Reputation: 799
I am trying to split up a text file into words, with \n
being counted as a word.
My input is this text file:
War and Peace
by Leo Tolstoy/Tolstoi
And I want a list output like this:
['War','and','Peace','\n','\n','by','Leo','Tolstoy/Tolstoi']
Using .split()
I get this:
['War', 'and', 'Peace\n\nby', 'Leo', 'Tolstoy/Tolstoi']

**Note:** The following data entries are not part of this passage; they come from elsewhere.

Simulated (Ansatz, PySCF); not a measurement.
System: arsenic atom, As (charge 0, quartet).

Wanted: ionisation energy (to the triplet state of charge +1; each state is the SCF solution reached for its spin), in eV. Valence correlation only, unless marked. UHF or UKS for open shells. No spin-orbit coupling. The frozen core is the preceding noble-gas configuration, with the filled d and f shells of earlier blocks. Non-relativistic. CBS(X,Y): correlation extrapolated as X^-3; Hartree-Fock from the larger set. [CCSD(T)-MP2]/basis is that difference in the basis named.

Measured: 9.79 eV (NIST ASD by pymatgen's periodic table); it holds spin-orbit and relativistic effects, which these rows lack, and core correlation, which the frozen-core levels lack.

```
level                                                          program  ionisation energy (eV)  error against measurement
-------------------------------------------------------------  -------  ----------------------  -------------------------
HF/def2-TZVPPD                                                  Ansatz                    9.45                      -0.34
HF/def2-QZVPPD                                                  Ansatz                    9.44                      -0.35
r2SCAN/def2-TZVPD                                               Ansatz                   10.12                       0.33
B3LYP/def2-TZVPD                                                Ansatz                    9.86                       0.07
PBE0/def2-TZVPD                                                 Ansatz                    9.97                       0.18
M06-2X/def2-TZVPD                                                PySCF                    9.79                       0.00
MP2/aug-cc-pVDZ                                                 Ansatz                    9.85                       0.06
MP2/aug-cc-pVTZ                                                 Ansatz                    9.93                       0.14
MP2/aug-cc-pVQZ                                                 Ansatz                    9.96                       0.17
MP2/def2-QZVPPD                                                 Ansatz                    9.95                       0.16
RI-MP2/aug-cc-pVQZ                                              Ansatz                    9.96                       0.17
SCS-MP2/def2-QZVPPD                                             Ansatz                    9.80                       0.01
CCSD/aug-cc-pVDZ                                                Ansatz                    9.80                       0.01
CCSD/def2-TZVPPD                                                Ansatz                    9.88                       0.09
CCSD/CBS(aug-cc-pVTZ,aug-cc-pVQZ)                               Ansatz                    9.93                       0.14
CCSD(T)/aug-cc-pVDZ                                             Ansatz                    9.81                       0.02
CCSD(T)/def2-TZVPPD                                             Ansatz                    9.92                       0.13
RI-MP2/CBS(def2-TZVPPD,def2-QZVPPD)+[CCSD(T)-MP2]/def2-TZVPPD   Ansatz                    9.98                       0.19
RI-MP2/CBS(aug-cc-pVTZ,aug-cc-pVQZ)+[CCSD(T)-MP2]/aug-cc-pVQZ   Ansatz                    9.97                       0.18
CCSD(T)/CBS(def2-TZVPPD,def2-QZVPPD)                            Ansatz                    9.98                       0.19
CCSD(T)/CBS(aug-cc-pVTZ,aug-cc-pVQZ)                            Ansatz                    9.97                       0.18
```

So I started writing a program to put the \n as a separate entry after the word, code following:
for oldword in text:
counter = 0
newword = oldword
while "\n" in newword:
newword = newword.replace("\n","",1)
counter += 1
text[text.index(oldword)] = newword
while counter > 0:
text.insert(text.index(newword)+1, "\n")
counter -= 1
However, the program seems to hang on the line counter -= 1
, and I can't for the life of me figure out why.
NOTE: I realise that were this to work, the result would be ['Peaceby',"\n","\n"]; that is a different problem to be solved later.
Upvotes: 4
Views: 7588
Reputation: 30258
As you are reading a file you can handle things line by line which allows you split a line at a time handling the newlines appropriately:
>>> [word for line in inputFile for word in line.rstrip('\n').split() + ['\n']]
['War', 'and', 'Peace', '\n', '\n', 'by', 'Leo', 'Tolstoy/Tolstoi', '\n']
The simple breakdown:
for line in inputFile
: For each line in the inputFilefor word in line.rstrip('\n').split() + ['\n']
: Strip off the newline and split the line adding the new line back on as a separate elementAs noted if you use split()
with no separator then you don't actually need the rstrip('\n')
.
You could use these exact expressions as a loop instead of a list comprehension:
result = []
for line in inputFile:
for word in line.rstrip('\n').split():
result.append(word)
result.append('\n')
print(result)
Which gives the sames output:
['War', 'and', 'Peace', '\n', '\n', 'by', 'Leo', 'Tolstoy/Tolstoi', '\n']
Upvotes: 0
Reputation: 85422
This yet another variation:
with open('data.txt') as fobj:
for line in fobj:
words.extend(line.split())
words.append('\n')
It splits for words at all spaces including tabs.
Upvotes: 0
Reputation: 107287
You don't need such complicated way, You can simply use regex and re.findall()
to find all the words and new lines:
>>> s="""War and Peace
...
... by Leo Tolstoy/Tolstoi"""
>>>
>>> re.findall(r'\S+|\n',s)
['War', 'and', 'Peace', '\n', '\n', 'by', 'Leo', 'Tolstoy/Tolstoi']
'\S+|\n'
will match all the combinations of none whitespace character with length 1 or more (\S+
) or new line (\n
).
If you want to get the text from a file you can do the following:
with open('file_name') as f:
re.findall(r'\S+|\n',f.read())
Read more about regular expressions http://www.regular-expressions.info/
Upvotes: 7
Reputation: 6360
In order to get rid of both \n
characters and split by spaces successfully to get each index of the list being a different word, you can first replace the values of \n\n
with a single space...string.replace('\n\n', ' ')
and equate it to a new string, then split by spaces...newString.split(' ')
Upvotes: 0